Just for laughs, I offer you the first word problem that I encountered 63 years ago followed by another one for you to tackle, if you desire.
One of the oldest and most popular problems in the field of recreational mathematics involves the plight of a fly traveling back and forth between two trains approaching one another on the same track. The usual initial reaction is that a solution is obtainable only with some level of higher mathematics. While it is true that the answer can be derived by summing an infinite geometric series, it is also derivable by means of two simple observations and calculations. The following is a typical version of the problem. The long and short solutions are given below. Two trains are traveling toward one another on the same track. One train is traveling at a speed of 40mph while the other is traveling at a speed of 60mph. At the point in time when the two trains are 200 miles apart, a fly sitting on the nose of one train starts to fly down the track toward the other train. When the fly reaches the other train, it instantaneously turns around and starts flying back toward the first train. The fly continues in this manner, flying back and forth, until the two trains crash into one another and the fly is crushed. If, during this cyclic flight path of the fly, it travels at the constant speed of 80mph, how much distance will the fly have covered in his back and forth journey?
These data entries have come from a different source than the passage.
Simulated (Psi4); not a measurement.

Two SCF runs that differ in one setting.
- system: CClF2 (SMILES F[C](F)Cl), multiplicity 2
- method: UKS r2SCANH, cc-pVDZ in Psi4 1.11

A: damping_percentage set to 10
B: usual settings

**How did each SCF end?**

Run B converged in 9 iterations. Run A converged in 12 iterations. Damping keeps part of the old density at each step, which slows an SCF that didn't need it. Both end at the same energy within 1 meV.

A boy, a girl, and a trained dog, go for a 10 mile walk. The boy and girl can walk at 2 MPH and the dog can trot at 4 MPH. They also have a bicycle which only one of them can use at a time (including the smart dog!). Ruff! When riding the bike, the boy and girl can each peddle at 12 MPH while the dog can pedal at 16 MPH. Ruff! They all leave at the same time and arrive at their destination "at the same time." Ruff! What is the shortest time in which all three can simultaneously complete the trip? Ruff Ruff! (Good luck!) [Hint-Don't bark up the wrong tree.]
6 L A T E S T R E P L I E S (Newest First)
Posted - 04/21/2013 : 06:28:03 I haven't cracked this one yet. All I have done so far is compute the time taken for two different methods of getting everyone to the destination at the same time. One when they always move forward with the boy and girl riding the bike for an equal amount of time, and one where the dog takes the bike backwards sometimes. I have not convinced myself as to whether or not there is a better way.
Anybody have any ideas?
Posted - 04/04/2013 : 20:55:16
quote:Originally posted by Ultraglide
I have a couple of questions about the second problem. Do they all cover exactly 10 miles and do any of them stop (other than to possibly mount or dismount the bicycle - which we can consider zero time)?
Wow! It has been so long ago that I tackled this one that I can't be certain. As best as I can remember, without pawing over the solution again, any one of them can reverse direction in order to pick up another. This implies that the total distance traveled by anyone of them could be more than 10 miles. As implied, either or all could be traveling backwards at one point or another.
Thanks for taking a shot at it.
Posted - 04/04/2013 : 17:56:08
quote:Originally posted by TchrWill
Right on the money ultraglide. I was reasonably certain that most, if not all, having read this would know the short answer. The guy that gave me the problem 63 years ago had given it to one of his professors who then went down the calculus path. It does fool some people.
Thanks for taking the time to respond.
Thanks for posting these interesting problems, Bill!
All the best, Gisele
Posted - 04/04/2013 : 17:39:29 I have a couple of questions about the second problem. Do they all cover exactly 10 miles and do any of them stop (other than to possibly mount or dismount the bicycle - which we can consider zero time)?
Posted - 04/04/2013 : 15:19:54 Right on the money ultraglide. I was reasonably certain that most, if not all, having read this would know the short answer. The guy that gave me the problem 63 years ago had given it to one of his professors who then went down the calculus path. It does fool some people.
Thanks for taking the time to respond.
Posted - 04/04/2013 : 14:30:00 Problem 1: The distance between the trains is decreasing at 100 mph so they will meet in 2 hours. Since the fly is flying for two hours at 80 mph (a mighty fast fly) it will travel 160 miles.